Policy Politics & Elections Sep 1, 2020
How Did School Desegregation Shape the Political Ideology of White Students Later in Life?
A new study suggests that, more than four decades later, the impact of these policies on political leanings is apparent.
Yevgenia Nayberg
It’s been 65 years since the Supreme Court declared racially segregated schools unconstitutional in the Brown v. Board of Education decision. But American schools still have a glaring segregation problem. A recent report found that more than half of the country’s students learn in racially concentrated districts, where over 75 percent of students are either white or nonwhite.
Desegregating schools has been associated with improved long-term outcomes for Black students. Less is known of the long-term impact on white students who attended desegregated schools. One unknown: Did mandatory desegregation programs shape white students’ political ideology as adults?
Jörg Spenkuch, associate professor of managerial economics and decision sciences at the Kellogg School, is interested in this question and the way it could help illuminate broader ones: What determines our political leanings, and to what extent are they determined by experiences we have when we’re young?
To explore these ideas, Spenkuch teamed up with Ethan Kaplan, at the University of Maryland, and Cody Tuttle, a postdoctoral scholar at Princeton. In new research, they investigate whether white students who were assigned via court order to attend predominantly Black schools in 1970s Louisville, Kentucky, appear to have been shaped politically by the experience.
The researchers believe this is the first paper to consider whether mandatory desegregation programs leave an imprint on white students’ political views 40 years after the fact.
And it appears that, indeed, they do. The researchers find that white men assigned to attend predominantly Black schools in Louisville were more likely to be registered as Democrats and to support liberal causes four decades later than white-male peers who were not.
“For policymakers who are currently contemplating whether to lift school desegregation programs that are still in place, or to implement new ones, what’s important to understand is: What is the net effect of these programs?” Spenkuch says.
An Order to Desegregate in Louisville
When, in December 1974, a federal court ordered that public schools in Lousiville would have to be desegregated, it came as a surprise—and a hotly controversial one. The city, and Jefferson county in which it sits, each operated separate, unequal, and highly segregated school districts. Within Louisville itself, roughly 80 percent of white students attended schools that were at least 90 percent white, and 76 percent of Black students attended schools that were at least 90 percent Black. Jefferson County’s schools were nearly all white.
An appeals court decision in July 1975 ruled that full desegregation had to be enacted in Louisville and Jefferson County at the beginning of the next school year—which was less than two months away.
The ruling judge worked with experts from the Kentucky Commission on Human Rights and with staff members from both school districts to quickly draw up a viable busing plan. The resulting plan mandated that children would be bused depending on the first letter of their last names, their grade levels, and their race.

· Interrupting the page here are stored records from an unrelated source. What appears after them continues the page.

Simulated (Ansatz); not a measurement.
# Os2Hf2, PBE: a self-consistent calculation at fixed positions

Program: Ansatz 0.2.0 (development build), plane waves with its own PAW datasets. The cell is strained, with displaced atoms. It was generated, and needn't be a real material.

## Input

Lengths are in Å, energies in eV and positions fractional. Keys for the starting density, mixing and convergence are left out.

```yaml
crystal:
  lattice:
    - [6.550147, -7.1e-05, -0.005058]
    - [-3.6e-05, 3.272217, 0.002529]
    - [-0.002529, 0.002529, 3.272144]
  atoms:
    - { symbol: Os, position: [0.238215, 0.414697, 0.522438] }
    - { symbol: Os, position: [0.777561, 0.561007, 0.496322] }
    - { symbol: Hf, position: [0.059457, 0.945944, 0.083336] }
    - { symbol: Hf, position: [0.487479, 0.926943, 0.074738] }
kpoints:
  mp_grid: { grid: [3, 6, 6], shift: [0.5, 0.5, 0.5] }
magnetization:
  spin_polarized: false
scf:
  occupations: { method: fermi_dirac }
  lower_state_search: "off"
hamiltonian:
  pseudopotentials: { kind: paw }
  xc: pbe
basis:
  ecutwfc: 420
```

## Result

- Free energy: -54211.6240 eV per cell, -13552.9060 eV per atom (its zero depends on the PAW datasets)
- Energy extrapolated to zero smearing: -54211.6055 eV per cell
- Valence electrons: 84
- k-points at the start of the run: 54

“I was surprised by how large the effect on party registration was. This is certainly a nontrivial effect.”
Tuttle, who is himself from Louisville, has previously examined the economic impact of the same Louisville desegregation program on both Black and white students. In that paper, he found that Black students who were bused to predominantly white schools appeared to see economic benefits later in life, while at the same time there was no change in the earnings of white students who attended predominately Black schools.
At the time, however, this plan sparked violent white backlash; on one of the first days of the school year, the Chicago Tribune reported, a mob of 10,000 white students at a suburban high school set fire to buses and threw rocks as Black students tried to board them.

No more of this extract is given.